How to cope with rejection
Here at Frame we acknowledge that rejection is tough! Yet, something that we all experience at some point, especially along our career pathways.
When coping with rejection it is so important to acknowledge that one rejection is not the end-all. There will always be alternate, better, future opportunities around the corner.
This article was originally published by The Twenties Club.
I’m not sure if this counts as women’s intuition or not, but often when girls write into The Twenties Club with article ideas, questions or fears, there are recurring themes. See if you can spot the pattern in the following messages sent in by readers:
“I’ve just started applying for grad positions and all the interviewers keep saying the same thing: that they ‘liked’ me but found a better candidate.”
“A tiny piece of me dies every time I get a rejection email.”
“I’m finding the whole process of applying for jobs really disheartening and it’s starting to affect my self-esteem.”
“I gave the best interview I’d ever done and just found out I didn’t get the job.”
“It’s clerk application season for law students and I haven’t had a single offer.”
And it just went on and on.
Rejection – whether in employment, friendship or love – has always been a deeply personal affair, and that’s because we attach so many of our insecurities to it. Like an overflowing coat rack with jackets and hats and soggy umbrellas, only to discover it wasn’t a coat rack at all but a dejected lampshade. We attach our personality to rejection. Our appearance. Our upbringing and our trauma. Our intelligence and the grades we got at university. I once told a friend that I believed the reason a guy hadn’t called me after a date was because I’d asked too many questions (?). It was such a bizarre thing to assume, and yet I’d grabbed it from my overflowing lampshade of insecurities and walked around in it for weeks.
What’s often missing in conversations about job rejection is some rationale: When you miss out on an offer or a second interview or (even more painful) when you make it to the final round for a position only for the employer to give it to somebody else, the outcome of that experience is not that you will never get a job. The outcome is not that you will never succeed or advance in your career. The outcome is that you….didn’t get the job. That’s it! A singular (albeit devastating) outcome – not a new mould in which the rest of your life will be poured into and set. The only truth in rejection is the rejection part, the rest of is merely the opinions of an interviewee lumped together with the subconscious projection of the baggage you’ve accumulated over a lifetime.

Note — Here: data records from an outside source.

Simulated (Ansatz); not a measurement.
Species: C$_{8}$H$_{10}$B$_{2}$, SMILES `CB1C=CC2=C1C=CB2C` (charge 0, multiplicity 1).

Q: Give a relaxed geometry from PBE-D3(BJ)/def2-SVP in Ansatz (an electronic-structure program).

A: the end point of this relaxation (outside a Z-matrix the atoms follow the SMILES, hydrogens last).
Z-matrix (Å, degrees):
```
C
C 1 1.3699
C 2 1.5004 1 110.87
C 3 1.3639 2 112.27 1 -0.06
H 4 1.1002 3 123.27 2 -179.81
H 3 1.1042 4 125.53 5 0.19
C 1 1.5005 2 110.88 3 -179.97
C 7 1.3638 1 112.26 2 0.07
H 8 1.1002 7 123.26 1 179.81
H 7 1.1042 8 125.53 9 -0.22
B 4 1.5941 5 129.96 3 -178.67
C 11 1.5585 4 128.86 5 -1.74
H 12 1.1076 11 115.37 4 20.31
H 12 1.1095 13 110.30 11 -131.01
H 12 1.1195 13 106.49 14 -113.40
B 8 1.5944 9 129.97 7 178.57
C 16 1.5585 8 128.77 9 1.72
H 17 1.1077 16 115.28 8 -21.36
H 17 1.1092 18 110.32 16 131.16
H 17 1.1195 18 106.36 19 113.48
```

When it comes to the employment process, the behaviour I take issue with when young girls apply for jobs is what I call the handing of power . A young woman walks into an interview, shakes hands with the employer, hands over her CV and then hands over her power. I’m using female pronouns here because if we’ve learnt anything from the recent study that revealed one in eight men believe they could win a point off 23-time grand slam winner Serena Williams it’s, well, that only one in eight men believe they could win a point off 23-time grand slam winner Selena Williams. Young women have been conditioned to believe that the employer is God. That somehow the employer knows your strengths better than you do, and that’s just not the case. If you know you’re good with numbers or graphic design or delegating or speaking french, then bombing an interview doesn’t negate any of those things. You don’t loos a skill just because you missed out on a summer internship at a law firm when you were 22 year’s old. Get - and I say this with love – over yourself. Employers are human and sometimes they’ll make a mistake; they’ll choose the wrong candidate or regret their decision. And on other occasions you’ll have lost before you even entered the room; the company wanted someone older, younger, from a different industry, from the same industry, from Germany (YOU DON’T KNOW).
There’s a chance that nothing I’ve said here will make you feel better, don’t worry I get it. This stuff is hard and uncomfortable. But if I can encourage you to do anything it is to hold onto your power. Approach every job application with a strong sense of self – clutch onto it tightly. Keep it in your blazer pocket or your handbag or tucked behind the case of your iPhone, and ensure that the only thing you hand over in an interview is your CV and the cover letter your flatmate wrote.